Donald Trump didn’t dream all this up on his own. Yes, Stephen Miller formulated the draconian, “zero tolerance” policy but Miller learned much of what he knows from working as communications director for Jeff Sessions. The Trump Doctrine is “Fuck Obama” but the immigration policy change implemented in May is the outworking of the Sessions Doctrine. The Atlantic:
…behind the scenes, even as the president has agitated in public about firing his attorney general, Sessions is the true architect of much of what people believe to be Trump’s domestic-policy agenda. As implemented in recent decisions to curtail asylum grants, ramp up immigration enforcement, and dial back criminal-justice reform and voting-rights protections, this agenda is more than just the reversal of policies enacted during the Barack Obama era, which Trump promised during his campaign. Rather, from the Black Belt in Alabama in the 1980s to the farthest reaches of the border fence today, the Sessions Doctrine is the endgame of a long legal tradition of undermining minority civil rights.

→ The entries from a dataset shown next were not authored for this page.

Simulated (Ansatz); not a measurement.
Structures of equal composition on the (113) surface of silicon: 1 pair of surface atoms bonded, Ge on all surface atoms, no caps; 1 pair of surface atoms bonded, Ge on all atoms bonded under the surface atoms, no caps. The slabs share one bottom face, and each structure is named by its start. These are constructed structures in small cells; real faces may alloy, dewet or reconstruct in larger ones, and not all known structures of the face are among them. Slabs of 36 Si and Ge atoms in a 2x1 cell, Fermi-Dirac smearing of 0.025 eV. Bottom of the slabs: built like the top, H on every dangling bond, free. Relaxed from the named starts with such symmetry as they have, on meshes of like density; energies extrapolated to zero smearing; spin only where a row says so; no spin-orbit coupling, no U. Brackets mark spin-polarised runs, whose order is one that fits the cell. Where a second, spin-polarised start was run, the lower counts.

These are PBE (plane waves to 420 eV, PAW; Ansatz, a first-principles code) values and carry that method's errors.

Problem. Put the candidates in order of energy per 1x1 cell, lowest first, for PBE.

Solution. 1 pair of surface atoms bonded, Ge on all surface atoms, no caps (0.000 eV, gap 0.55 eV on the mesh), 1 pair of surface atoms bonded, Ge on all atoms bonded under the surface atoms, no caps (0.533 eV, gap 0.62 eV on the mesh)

The Sessions Doctrine has moved somewhat suddenly to the forefront of the national conversation in the wake of aggressive moves by the Justice Department against immigration. Sessions has recently pushed for changes in the Executive Office for Immigration Review (EOIR), the immigration-court system embedded within the DOJ. He’s considering ways to force judges to process more deportation cases, changes that several experts say will undoubtedly mean that fewer people receive due process or fair hearings.
The attorney general has also moved to firmly limit asylum grants, and last week announced that he could effectively eliminate the ability of immigrants who face domestic or gang violence back home to successfully apply for asylum. That decision risks sending more vulnerable women and targets of gang violence back to dangerous situations.
The GOP is falling right into line with what amounts to egregious human rights violations and a national disgrace playing out on the southern border. A few Republican senators, among them Susan Collins and Ben Sasse, have voiced their concerns but they have not yet signed Dianne Feinstein’s bill which would prevent splitting up families at the border. The New Yorker cites a recent report which states that approximately 11,500 migrant children have been separated from their parents and been incarcerated and by the end of August the figure could rise to 30,000.
The Republicans have no shame, so don’t count on a crisis of conscience to walk back this horrible policy. The Sword of Damocles, if there is one, is fear of November, and as the New York Post pointed out, Trump’s best option is to blame Sessions, which he has no problem doing, and reverse course, because “trying to tough this one out is guaranteed disaster.” We can only hope that is indeed the case. And if those children understood the situation, that is what they would be praying for huddled on mats under their aluminum blankets at night. This has ceased to be a partisan issue, this is about plain right v. wrong.